Placing a suite of response equipment throughout the Arctic, including aerial in situ burn and dispersant capability, would provide immediate access to a number of rapid response oil spill countermeasure options, NRC said.
“Given the proximity of U.S. Arctic waters to international territories, certain factors should be addressed in advance of an actual event, including communications between command centers, coordinated planning, trans-boundary movement of people and equipment, and identification of translators,” NRC noted.
At this time, no funding mechanism exists for the development, deployment and maintenance of temporary and permanent infrastructure. One solution is a funding mechanism for infrastructure development and oil spill response operations is a public-private-municipal partnership to receive a percentage of lease sale revenues, rents, bonuses, or royalty payments that are currently deposited in the federal treasury.
The U.S. Coast Guard, which will need to expand its presence and performance capacity in the Arctic, and the Alaska Department of Environmental Conservation should develop an oil spill training program in order to develop trained response teams in local villages. Industry also should continue its participation in local training initiatives as well.
The Coast Guard will need to bolster its capacity for area-specific training, icebreaking capability, improved availability of vessels for oil spill response and other emergency situations, and aircraft and helicopter support facilities for open water season and, eventually, year-round response.
“Furthermore, Arctic assignments for trained and experienced personnel and tribal liaisons should be of longer duration, to take full advantage of their skills,” NRC said. “Sustained funding will be needed to increase the USCG presence in the Arctic and to strengthen and expand its ongoing Arctic oil spill research programs.”
NRC also recommended that the Coast Guard expand its bilateral agreement with Russia to include Arctic oil spill scenarios and conduct regularly scheduled exercises to establish joint responses under Arctic conditions. The United States also should be on existing bilateral agreements with Russia and Canada to develop and exercise a joint contingency plan.
The National Research Council conducted the study on behalf of the American Petroleum Institute, the U.S. Arctic Research Commission, the Bureau of Safety and Environmental Enforcement (BSEE), the Bureau of Ocean Energy Management, the U.S. Coast Guard, the Marine Mammal Commission, the National Oceanic and Atmospheric Administration and the Oil Spill Recovery Institute.
The organizations asked the National Research Council to examine the current state of science and engineering for oil spill response and environmental assessment, with a focus on the potential impact on U.S. waters in the Bering Sea and the Beaufort and Chukchi seas.

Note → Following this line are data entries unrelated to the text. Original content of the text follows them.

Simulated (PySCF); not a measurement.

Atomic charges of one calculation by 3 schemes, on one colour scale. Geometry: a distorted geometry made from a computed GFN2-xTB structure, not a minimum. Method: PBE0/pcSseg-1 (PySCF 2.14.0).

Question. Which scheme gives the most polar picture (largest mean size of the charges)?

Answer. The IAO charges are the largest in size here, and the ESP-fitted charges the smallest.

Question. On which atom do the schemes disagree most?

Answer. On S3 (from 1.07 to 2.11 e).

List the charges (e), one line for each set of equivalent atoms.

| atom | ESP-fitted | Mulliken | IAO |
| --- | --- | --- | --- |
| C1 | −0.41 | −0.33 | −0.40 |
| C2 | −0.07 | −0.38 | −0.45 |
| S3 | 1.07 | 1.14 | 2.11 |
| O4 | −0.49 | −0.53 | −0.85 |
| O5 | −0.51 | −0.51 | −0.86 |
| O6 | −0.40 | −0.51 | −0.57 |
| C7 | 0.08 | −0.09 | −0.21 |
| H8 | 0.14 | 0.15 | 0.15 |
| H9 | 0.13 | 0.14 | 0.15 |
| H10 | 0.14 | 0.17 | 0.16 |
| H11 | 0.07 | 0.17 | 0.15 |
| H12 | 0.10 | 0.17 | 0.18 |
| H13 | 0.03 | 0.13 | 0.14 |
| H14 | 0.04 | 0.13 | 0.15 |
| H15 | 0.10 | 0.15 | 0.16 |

Industry, academic, government, non-governmental, grassroots and international efforts should be integrated into the program, with a focus on peer review and transparency. An interagency permit approval process that will enable researchers to plan and execute deliberate releases in U.S. waters also is needed, NRC said in its report on recommendations for improving the United States’ readiness in preventing and responding to oil spills.
Oil spill research priorities should leverage existing joint agreements and be address through a “comprehensive, coordinated effort” that links industry, government, academia, international and local experts, and non-government organizations, NRC said in the report. NRC also recommended that the Interagency Coordinating Committee on Oil Pollution Research, which is responsible for coordinating oil spill research and development among agencies and other partners, should head up the oil spill research effort.
“Industry takes the subject of safe operations and protection of the environment in the Arctic seriously,” API said in an April 23 statement to Rigzone. “We’re encouraged by the report’s emphasis on the need for the full toolbox of spill response technologies to be available in the event of an incident, because – as the report says – no single technique can be guaranteed to work in all situations.”
API said it supports the report’s call for collaboration in research, openness to sharing data and research findings, its emphasis on prevention, its call for support for an increased Coast Guard presence and capability in the Arctic, and for pursuit of oil spill research that includes a program of controlled releases of oil under careful protocols so that government, the public and industry can get the information necessary to assure the best possible spill response capability in the Arctic environment.
“We look forward to working with the NRC, federal and state government representatives, and other stakeholders to ensure that we have an appropriate, effective and efficient system in place to prevent, mitigate and respond to spills in the Arctic,” API said.
Industry and academia continue to research Arctic oil spill technology as the global oil and gas industry turns its attention to Arctic exploration and production. One oil and gas industry-led effort is the Arctic Oil Spill Response Joint Industry Programme, which was launched in January 2012 to examine the effectiveness of existing oil spill response technology.
A ‘tremendous amount’ of oil spill recovery research currently is taking place at Ohmsett, BSEE’s National Oil Spill Research and Renewable Energy Test Facility, in addition to the ongoing work with BSEE’s international partners through the Arctic Council, said BSEE’s Alaska Region Director Mark Fesmire during an April 17 panel discussion in Washington D.C. on applying lessons learned in Arctic drilling. Fesmire said that BSEE is committed to ensuring that Arctic drilling operations, if they occur, will be done safely.